Raj Hazarika, who runs many sports academies in the National Capital Region, and has submitted a petition to the Union Sports Minister to support such institutes in this moment of crisis, brings to the fore the plight of many sports professionals.
Broken our backs
“The situation has broken our backs,” says Hazarika. “We have zero income. Several families depend on us. We have opened our centres with government permission, and follow all hygiene norms. Yet, there is no inflow. Due to the rising number of cases, people are afraid to step out. Therefore income is almost nil.”
Hazarika feels schemes like collateral-free loans can help sports professionals tide over the tough phase and stick to their chosen sports careers. “Some of the coaches who went back home have refused to return to work in the field of sports. E. Satyaraj, a reputed tennis coach from Chennai, is now running a South Indian food cart in Kanpur,” says Hazarika.

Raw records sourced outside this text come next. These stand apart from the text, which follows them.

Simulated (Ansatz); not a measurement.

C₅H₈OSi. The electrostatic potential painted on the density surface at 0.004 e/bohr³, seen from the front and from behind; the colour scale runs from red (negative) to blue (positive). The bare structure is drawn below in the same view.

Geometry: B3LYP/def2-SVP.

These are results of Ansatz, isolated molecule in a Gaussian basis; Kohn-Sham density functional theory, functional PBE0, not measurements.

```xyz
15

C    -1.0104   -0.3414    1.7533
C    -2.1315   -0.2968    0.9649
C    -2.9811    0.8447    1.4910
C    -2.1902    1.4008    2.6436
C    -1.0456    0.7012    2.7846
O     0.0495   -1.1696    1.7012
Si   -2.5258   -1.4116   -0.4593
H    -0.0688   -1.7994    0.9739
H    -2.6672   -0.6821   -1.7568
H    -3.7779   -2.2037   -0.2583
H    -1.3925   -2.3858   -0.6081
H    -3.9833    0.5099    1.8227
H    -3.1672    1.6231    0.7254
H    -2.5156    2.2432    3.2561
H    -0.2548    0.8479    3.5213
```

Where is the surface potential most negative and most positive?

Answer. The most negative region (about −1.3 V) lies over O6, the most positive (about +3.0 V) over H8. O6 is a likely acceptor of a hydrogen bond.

Aman Dev, a tennis coach from Kolkata, works in a grocery shop while Nazim Ul Islam, a tennis coach from Delhi, has fallen back on his polytechnic qualification to become a refrigerator and air-conditioning mechanic.
The list gets longer.
“K. Ramandeep, a former junior India player and a full-time coach with FC Barcelona Football School in India, has gone back to farming in Jalandhar. Siddharth Dalal, who was head coach of the Junior NBA India team two years ago, is supplying biscuits to grocery shops,” says Hazarika.
Another qualified basketball coach from Rajasthan, Vikram Singh, drives a ‘tuk-tuk’ in his hometown. The pulse of Indian sports is feeble; give it the required life support, pleads Hazarika.